Deal v. McLeroy

346 S.W.2d 934 | Tex. App. | 1961

346 S.W.2d 934 (1961)

Addle Mae Webb DEAL et vir, Appellants,
v.
Mike A. McLEROY, Appellee.

No. 3869.

Court of Civil Appeals of Texas, Waco.

May 18, 1961.
Rehearing Denied June 8, 1961.

Bierwirth & Rosenbaum, Leonard Z. Finger, Houston, for appellants.

Fulbright, Crooker, Freeman, Bates & Jaworski, Gibson Gayle, Jr., Houston, for appellee.

WILSON, Justice.

Appellant contends certain jury findings in a rear-end automobile collision case are contrary to the overwhelming preponderance of the evidence. These findings are to the effect that defendant did not fail to make proper application of his brakes, that the collision was the result of an unavoidable accident, and defendant was acting in emergency in which he used due care.

Appellant says the court erred in overruling her motion for judgment non obstante veredicto on these grounds. Such judgment may not be rendered on the basis findings are contrary to the overwhelming preponderance of the evidence. Gulf, Colorado *935 & Santa Fe Ry. Co. v. Deen, 158 Tex. 466, 312 S.W.2d 933, 937.

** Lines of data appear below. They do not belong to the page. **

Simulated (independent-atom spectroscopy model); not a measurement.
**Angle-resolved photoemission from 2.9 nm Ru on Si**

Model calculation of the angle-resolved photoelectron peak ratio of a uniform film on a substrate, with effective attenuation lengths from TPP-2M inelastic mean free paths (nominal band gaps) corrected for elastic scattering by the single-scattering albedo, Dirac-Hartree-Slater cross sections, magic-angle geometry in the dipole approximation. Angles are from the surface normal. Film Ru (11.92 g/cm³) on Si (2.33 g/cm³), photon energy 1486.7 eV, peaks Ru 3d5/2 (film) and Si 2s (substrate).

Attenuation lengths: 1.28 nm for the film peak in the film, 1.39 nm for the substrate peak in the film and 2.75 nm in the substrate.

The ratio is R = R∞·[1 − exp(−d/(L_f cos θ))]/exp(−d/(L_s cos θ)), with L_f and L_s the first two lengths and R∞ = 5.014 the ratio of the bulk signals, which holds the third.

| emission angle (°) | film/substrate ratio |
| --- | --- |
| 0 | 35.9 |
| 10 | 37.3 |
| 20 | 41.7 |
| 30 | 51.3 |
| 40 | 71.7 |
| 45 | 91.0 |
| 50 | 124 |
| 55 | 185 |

It is urged that the motion for new trial was erroneously overruled for the same reasons. The evidence was conflicting. There is adequate evidence from which the jury could have properly decided that appellee was led to believe the automobile occupied by appellant would continue traveling across the intersection in question when the green traffic control signal light changed to an amber caution light; that appellants' vehicle stopped suddenly and unexpectedly, and that an ordinarily prudent person would not necessarily have anticipated the stop in time to apply brakes in a manner other than did appellee.

We have reviewed the evidence, and the points are overruled. Affirmed.